V. I. Lenin

Speech At A Public Meeting In Simonovsky Sub-District[1]

June 28, 1918

Brief Newspaper Report


Delivered: 29 June, 1918
First Published: June 29, 1918; Izvestia VTSiK No. 133; Published according to the Izvestia text
Source: Lenin’s Collected Works, 4th English Edition, Progress Publishers, Moscow, 1972 Volume 27, pages 492-493
Translated: Clemens Dutt; Edited by Robert Daglish
Transcription/HTML Markup: David Walters & Robert Cymbala
Online Version: Lenin Internet Archive March, 2002


(The workers gave Lenin a rousing welcome.) Lenin spoke of the necessity of civil war and called upon the Moscow proletariat to organise solidly in the struggle both against the forces of counter-revolution and against famine and disruption.

He touched in passing on the Saratov and Tambov events, and pointed out that wherever revolts inspired by the Mensheviks and Right Socialist-Revolutionaries broke out, the working class rapidly became disillusioned with the views of these parties and no less rapidly overthrew the usurpers of the power of the workers and peasants.

We would receive telegrams; he said, appealing for aid, but before our troops could get half-way, the workers who had sent the appeal would inform us that the need for immediate assistance had passed as the usurpers had been defeated by local forces. Such was the case in Saratov, Tambov and other cities.

Lenin stated that, in general, war ran counter to the aims of the Communist Party. But the war that was being preached today was a sacred war; it was a civil war, a war of the working class against its exploiters.

Without effort, without tremendous expenditure of energy, he said, we should never set foot on the road to socialism. A successful fight for the ideals of the working class entailed organisation. Organisation was also needed to consolidate the gains we had won at the cost of such severe sacrifice and effort.

It was harder to retain power than to seize it, and we knew of many cases in history when the working class had taken power into its hands but had been unable to retain it merely because it did not possess strong enough organisations.
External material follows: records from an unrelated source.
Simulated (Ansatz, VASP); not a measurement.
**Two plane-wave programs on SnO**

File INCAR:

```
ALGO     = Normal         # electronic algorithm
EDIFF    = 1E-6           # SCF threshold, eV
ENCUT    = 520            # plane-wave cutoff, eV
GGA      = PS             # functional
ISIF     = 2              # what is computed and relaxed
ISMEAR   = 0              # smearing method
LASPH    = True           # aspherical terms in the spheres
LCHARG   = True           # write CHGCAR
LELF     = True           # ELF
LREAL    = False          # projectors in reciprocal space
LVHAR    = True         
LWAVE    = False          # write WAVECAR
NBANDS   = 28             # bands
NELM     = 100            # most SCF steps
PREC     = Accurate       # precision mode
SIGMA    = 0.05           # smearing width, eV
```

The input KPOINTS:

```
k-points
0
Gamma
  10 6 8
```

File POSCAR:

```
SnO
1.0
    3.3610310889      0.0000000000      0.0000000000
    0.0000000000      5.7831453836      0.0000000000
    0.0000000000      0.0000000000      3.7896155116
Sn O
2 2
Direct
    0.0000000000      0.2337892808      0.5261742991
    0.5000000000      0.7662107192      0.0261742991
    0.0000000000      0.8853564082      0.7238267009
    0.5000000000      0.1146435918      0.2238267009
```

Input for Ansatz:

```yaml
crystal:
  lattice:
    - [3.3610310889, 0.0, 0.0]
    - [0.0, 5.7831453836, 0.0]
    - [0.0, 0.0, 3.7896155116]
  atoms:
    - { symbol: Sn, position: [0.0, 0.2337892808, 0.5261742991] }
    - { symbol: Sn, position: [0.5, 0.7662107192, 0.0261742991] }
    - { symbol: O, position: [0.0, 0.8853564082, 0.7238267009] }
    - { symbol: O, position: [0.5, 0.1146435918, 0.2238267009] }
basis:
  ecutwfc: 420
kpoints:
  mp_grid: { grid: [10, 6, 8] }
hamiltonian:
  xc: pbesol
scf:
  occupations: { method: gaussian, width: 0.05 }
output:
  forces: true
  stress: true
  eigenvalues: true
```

The people were worn out, Lenin continued, and they might, of course, be driven to any folly, even to the acceptance of a Skoropadsky; for, in their mass, the people were ignorant.

Famine was imminent, but we knew that there was grain enough even without Siberia, the Caucasus and the Ukraine. There was enough grain in the provinces surrounding Moscow and Petrograd to last us until the new harvest, but it was all hidden away by the kulaks. We must organise the poor peasants, so as to get this grain with their help. A ruthless struggle with words, as well as action, must be waged on profiteering and profiteers.

Only the working class, knit together by organisation, could explain to the common people the need for war on the kulaks. The Russian people must know that the poor peasantry had a powerful ally in the shape of the organised urban proletariat.

The working class and the peasantry must not place too much hope in the intelligentsia, as many of the intellectuals beginning to side with us were expecting our downfall any moment.

Lenin concluded with an appeal to organise for the struggle of the workers and peasants against the kulaks, the landowners and the bourgeoisie. (Lenin’s speech ended amid a general ovation.)


Endnotes

[1] On June 28, 1918, on the instructions of the Moscow Party Committee meetings on the subject of the Civil War were held in all districts of Moscow. These enthusiastic mass meetings showed the working people’s growing trust in the Communist Party, their support for its policy and condemnation of the parties of the Mensheviks and Socialist-Revolutionaries, who were supporting the bourgeoisie whose actions had led to civil war. The meetings were addressed by prominent Party workers and also delegates from the Urals, the Volga country and other areas, who had come to Moscow for the Fifth All-Russia Congress of Soviets. The delegates described the counter-revolutionary activities of the Mensheviks and S.R.s and the fierce struggle the kulaks were waging against Soviet power.

Lenin spoke at the AMO Works (Simonovsky Sub-District), the former Mikhelson Works (Zamoskvorechye District) and in the Soviet Gardens in Rogozhsky District.

Four thousand workers and other employees at the former Mikhelson Works listened to Lenin’s speech and stated in their resolution that they approved the Moscow Soviet’s decision of June 25, 1918 on the, expulsion “for ever from the Soviets” of the Mensheviks and Socialist-Revolutionaries (Right and Centre), who, as members of the Soviets, had sabotaged their work and tried to overthrow Soviet power with the aid of foreign imperialists. The meeting appealed to all working people to “recall from all Soviets and their institutions the Right S.R.s and Mensheviks, who criminally and shamefully reside in the camp of the dark forces of the counter-revolution in order to betray our workers’ cause”.